Linux-ARM-Kernel Archive on lore.kernel.org
 help / color / mirror / Atom feed
From: Leo Yan <leo.yan@arm.com>
To: James Clark <james.clark@linaro.org>
Cc: coresight@lists.linaro.org, linux-arm-kernel@lists.infradead.org,
	Suzuki K Poulose <suzuki.poulose@arm.com>,
	Mike Leach <mike.leach@arm.com>,
	Yeoreum Yun <yeoreum.yun@arm.com>,
	Mark Rutland <mark.rutland@arm.com>,
	Will Deacon <will@kernel.org>, Yabin Cui <yabinc@google.com>,
	Keita Morisaki <keyz@google.com>,
	Jie Gan <jie.gan@oss.qualcomm.com>,
	Yuanfang Zhang <quic_yuanfang@quicinc.com>,
	Greg Kroah-Hartman <gregkh@linuxfoundation.org>,
	Alexander Shishkin <alexander.shishkin@linux.intel.com>,
	Tamas Petz <tamas.petz@arm.com>,
	Thomas Gleixner <tglx@kernel.org>,
	Peter Zijlstra <peterz@infradead.org>
Subject: Re: [PATCH v11 07/27] coresight: Take a reference on csdev
Date: Fri, 8 May 2026 14:28:44 +0100	[thread overview]
Message-ID: <20260508132844.GG3778514@e132581.arm.com> (raw)
In-Reply-To: <b9fb8b0f-54fc-4fd2-9a0f-44889b5a8eb0@linaro.org>

On Thu, May 07, 2026 at 03:55:26PM +0100, James Clark wrote:

[...]

> Hi Leo,
> 
> Testing on the Orion O6 board was all good, and so was stress testing
> concurrent sysfs mode and hotplug on Juno.

Thanks a lot for test!

> However, I was trying to stress test sysfs mode and rmmod on Juno and
> ran into an issue, although a similar issue is present without your
> patchset.

I don't think CPU PM introduces additional complexity for the above cases.
The reason is that CPU PM notifiers _only_ apply to active sessions, and
once a device is enabled, the module cannot be removed.

If the race conditions between enabling/disabling sessions and module
load/unload are properly handled, CPU PM should be safe. If we have bug
in these race conditions, the high frequency data access in CPU PM may
expose the issues - I don't expect CPU PM is the culprit.

> If you run an rmmod on all the coresight devices at the same time as an
> enable_source / disable loop you always get this:
> 
>  WARNING: possible circular locking dependency detected
>  7.0.0-rc1+ #713 Tainted: G                 N
>  ------------------------------------------------------
>  rmmod/1361 is trying to acquire lock:
>  ffff0008042f69a8 (kn->active#144){++++}-{0:0}, at:
> __kernfs_remove+0x1b8/0x2c8

kn->active is not a lock but an active reference of sysfs node, but it
use lockdep annotation to detect lock dependency.
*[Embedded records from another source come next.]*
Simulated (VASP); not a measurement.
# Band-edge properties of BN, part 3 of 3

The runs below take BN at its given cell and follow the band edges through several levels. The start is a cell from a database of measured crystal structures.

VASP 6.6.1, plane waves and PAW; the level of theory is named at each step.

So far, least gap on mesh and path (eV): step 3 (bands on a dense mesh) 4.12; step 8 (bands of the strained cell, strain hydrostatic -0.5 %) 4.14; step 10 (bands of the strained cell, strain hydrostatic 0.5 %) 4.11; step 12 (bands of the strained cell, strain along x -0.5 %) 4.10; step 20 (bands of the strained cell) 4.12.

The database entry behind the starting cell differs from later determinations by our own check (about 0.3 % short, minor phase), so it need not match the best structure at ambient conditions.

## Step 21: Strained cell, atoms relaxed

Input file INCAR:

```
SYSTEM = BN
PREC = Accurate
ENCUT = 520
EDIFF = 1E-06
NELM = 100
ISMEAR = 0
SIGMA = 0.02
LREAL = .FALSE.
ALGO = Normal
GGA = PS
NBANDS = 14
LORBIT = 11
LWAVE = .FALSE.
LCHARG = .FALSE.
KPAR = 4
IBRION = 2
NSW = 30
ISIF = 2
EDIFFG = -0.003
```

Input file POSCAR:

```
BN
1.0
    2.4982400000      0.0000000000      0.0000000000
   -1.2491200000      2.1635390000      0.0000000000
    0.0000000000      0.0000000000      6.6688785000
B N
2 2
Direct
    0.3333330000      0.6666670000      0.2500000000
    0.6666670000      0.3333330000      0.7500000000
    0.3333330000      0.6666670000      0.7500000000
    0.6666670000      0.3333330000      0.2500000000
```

>   Possible unsafe locking scenario:
>         CPU0                    CPU1
>         ----                    ----
>    lock(coresight_mutex);
>                                 lock(cpu_hotplug_lock);
>                                 lock(coresight_mutex);
>    lock(kn->active#144);
>   *** DEADLOCK ***

The potential deadlock sequence could be:

  kernfs_fop_write_iter()
   `> kernfs_get_active_of()    => acquire kn->active
   `> coresight_enable_sysfs()  => acquire coresight_mutex

  coresight_unregister()        => acquire coresight_mutex
   `> device_unregister()
       `> __kernfs_remove()
           `> kernfs_drain()    => acquire kn->active

> I think the issue can be fixed by releasing the coresight_mutex before
> device_unregister():
> 
>   diff --git a/drivers/hwtracing/coresight/coresight-core.c
> b/drivers/hwtracing/coresight/coresight-core.c
>   index 015363da12fa..620560880f12 100644
>   --- a/drivers/hwtracing/coresight/coresight-core.c
>   +++ b/drivers/hwtracing/coresight/coresight-core.c
>   @@ -1639,8 +1639,8 @@ void coresight_unregister(struct coresight_device
> *csdev)
>           coresight_remove_conns(csdev);
>           coresight_clear_default_sink(csdev);
>           coresight_release_platform_data(csdev->dev.parent, csdev->pdata);
>   -       device_unregister(&csdev->dev);
>           mutex_unlock(&coresight_mutex);
>   +       device_unregister(&csdev->dev);
>    }
>    EXPORT_SYMBOL_GPL(coresight_unregister);

If so, we also need to move device_register() out of the mutex scope.

That said, I still think we should dive a bit if can use smaller locking
granluarity (combining with bus management provided by device model).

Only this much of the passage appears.